Question

A rectangular stirp of asphalt paving is 5 meters longer than it is wide. its area is 300 square meters. find the length and width

Answer 1

Let's call L the width of the rectangle and W its width. The area of the rectangle is the product between the length and the width, and we are also told that the area is 300 square meters, so we can write
$A=L\cdot W=300$
Moreover, we know that the length is 5 meters longer than the width:
$L=W+5$
We have a system of 2 equations in 2 unknown variables, L and W. If we substitute the second equation into the first one, we get
$(W+5)\cdot W=300$
$W^2+5W-300=0$
which has two solutions: W=-20 and W=15. We can discard the negative solution since it does not have physical meaning, and now we can substitute the value of W into the second equation to find L:
$L=W+5=15+5=20$
Therefore, the rectangle has width 15 meters and length 20 meters.

Answer 2

Answer:

20 m and 15 m

Step-by-step explanation:

Let the width of the rectangle is x.

According to the question, the length is 5 m more than the width.

So, the length of the rectangle is x + 5.

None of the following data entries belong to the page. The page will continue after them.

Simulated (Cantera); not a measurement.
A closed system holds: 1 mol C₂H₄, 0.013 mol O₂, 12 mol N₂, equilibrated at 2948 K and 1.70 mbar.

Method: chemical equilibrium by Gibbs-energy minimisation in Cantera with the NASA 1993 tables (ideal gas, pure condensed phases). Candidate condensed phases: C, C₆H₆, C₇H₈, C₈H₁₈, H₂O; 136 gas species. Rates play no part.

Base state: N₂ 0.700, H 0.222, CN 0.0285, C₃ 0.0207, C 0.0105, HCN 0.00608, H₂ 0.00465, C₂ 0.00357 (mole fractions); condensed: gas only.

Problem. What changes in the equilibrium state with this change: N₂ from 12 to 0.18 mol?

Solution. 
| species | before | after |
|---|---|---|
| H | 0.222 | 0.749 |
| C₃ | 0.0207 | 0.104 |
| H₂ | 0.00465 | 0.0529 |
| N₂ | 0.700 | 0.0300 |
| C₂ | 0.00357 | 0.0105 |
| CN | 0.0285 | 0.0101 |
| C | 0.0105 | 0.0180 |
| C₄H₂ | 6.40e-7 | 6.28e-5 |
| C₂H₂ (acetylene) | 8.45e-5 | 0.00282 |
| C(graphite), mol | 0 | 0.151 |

Area of the rectangle is given by

$A = length \times widthA = x \times (x+5)A = x^{2}+5x$

As given in the question area is 300 square metre

So, $x^{2}+5x = 300$

$x^{2} + 5x -300 = 0$

$x^{2} + 20 x - 15x - 300 = 0$

$x(x + 20) -15 (x + 20) = 0$

$(x + 20) (x - 15) = 0$

$x = - 20, 15$

The width cannot be negative.

So width is equal to 15 m and length is equal to ( 15 + 5) = 20 m .